The city has decided to produce a plan for the future. People are wondering how the City of Vancouver will undertake what should be one of the most influential achievements of the 21st Century – the preparation of our Plan for the Future. Will this coming century be a time when successive populations will say,
“How fortunate we are that at the start of this century the Council of that time had the foresight and ability to create and implement a continuous planning process that has successfully enabled Vancouver to flourish in times of unprecedented technological, social, economic and political change”.
Perhaps this is the Council that will be able to start that process. I am starting a sequence of “Urbanarmers” that will explore that goal. Hopefully, as we learn more from City Hall about how they intend to involve us all in such a process, we will be able to participate as positively as possible in an exciting city wide process of building a community that can handle future change, however that might occur.

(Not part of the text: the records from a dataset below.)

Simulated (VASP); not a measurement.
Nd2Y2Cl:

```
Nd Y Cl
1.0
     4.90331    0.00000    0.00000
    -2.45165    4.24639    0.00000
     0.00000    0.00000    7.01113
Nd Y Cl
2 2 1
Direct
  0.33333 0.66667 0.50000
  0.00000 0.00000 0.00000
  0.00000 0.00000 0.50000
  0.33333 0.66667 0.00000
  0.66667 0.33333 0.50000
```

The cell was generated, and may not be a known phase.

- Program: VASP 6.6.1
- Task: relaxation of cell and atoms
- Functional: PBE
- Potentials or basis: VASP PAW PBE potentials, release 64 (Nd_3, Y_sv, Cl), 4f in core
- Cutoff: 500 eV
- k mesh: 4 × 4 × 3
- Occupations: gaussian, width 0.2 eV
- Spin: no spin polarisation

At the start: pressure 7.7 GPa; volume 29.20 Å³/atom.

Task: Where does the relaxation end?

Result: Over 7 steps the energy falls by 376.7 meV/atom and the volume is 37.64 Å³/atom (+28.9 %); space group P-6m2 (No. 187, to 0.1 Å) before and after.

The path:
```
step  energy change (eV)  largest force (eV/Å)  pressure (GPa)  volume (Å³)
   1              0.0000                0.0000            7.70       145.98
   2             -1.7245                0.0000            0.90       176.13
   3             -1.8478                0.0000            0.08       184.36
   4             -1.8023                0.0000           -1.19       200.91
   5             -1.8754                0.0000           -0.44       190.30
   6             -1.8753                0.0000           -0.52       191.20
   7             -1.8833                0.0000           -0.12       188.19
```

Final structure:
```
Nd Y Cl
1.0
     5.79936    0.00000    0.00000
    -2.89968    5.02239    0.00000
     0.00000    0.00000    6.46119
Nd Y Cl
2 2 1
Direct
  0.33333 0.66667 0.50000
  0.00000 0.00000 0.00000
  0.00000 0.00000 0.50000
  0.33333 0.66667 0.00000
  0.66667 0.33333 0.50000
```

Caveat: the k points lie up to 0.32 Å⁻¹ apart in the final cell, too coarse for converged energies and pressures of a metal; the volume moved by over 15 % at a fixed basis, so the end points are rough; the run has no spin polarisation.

Gil Kelley, General Manager of Planning, Urban Design, and Sustainability said recently:
“This is an opportunity to look quite broadly and quite deeply into the city’s future, – so I would say policies—whether they are recent or old—are fair game for review. I think this exercise, honestly, is more than a review of existing bylaws and plans. It’s an opportunity to actually think bigger than Vancouver has done in generations, perhaps”.
National Planning Policy Framework
Here is one of the ideas that must be on the minds of our planners? It is about an initiative being undertaken in the United Kingdom.
The 2018 National Planning Policy Framework sets out the Government’s planning policies for England and how these should be applied. It provides a framework within which locally-prepared plans for housing and other development can be produced.
The newly revised National Planning Policy Framework of the United Kingdom was the subject of a debate on the community engagement platform Commonplace about the best ways in which planners can manage truly effective consultation processes. Specifically, what does – and should meaningful ‘effective engagement’ really involve today?
- Just how effective is the word ‘effective’? What issues of interpretation does its use typically cause?
- How is community engagement evolving? What influences are social, demographic and technological changes having on the process?
- What impact are new forms of analysis such as sentiment mapping having on results of consultation exercises?
- To what extent is handheld technology redefining how we democratize the consultation process?
- What do people still get wrong about the fundamentals of engagement?
As a team of entrepreneurs, designers, technologists and urban planners, Commonplace is making engagement more open, trusted and diverse.
Commonplace is helping developers, councils, city managers and their communities to understand each others’ needs and communicate better. Traditional consultation can be manual, time intensive and a one-off snapshot. Commonplace aims to provide an ongoing channel of understanding and collaboration to reveal issues, suggest solutions, and help communities plan their neighbourhoods, co-design solutions and analyze the social impact of new developments.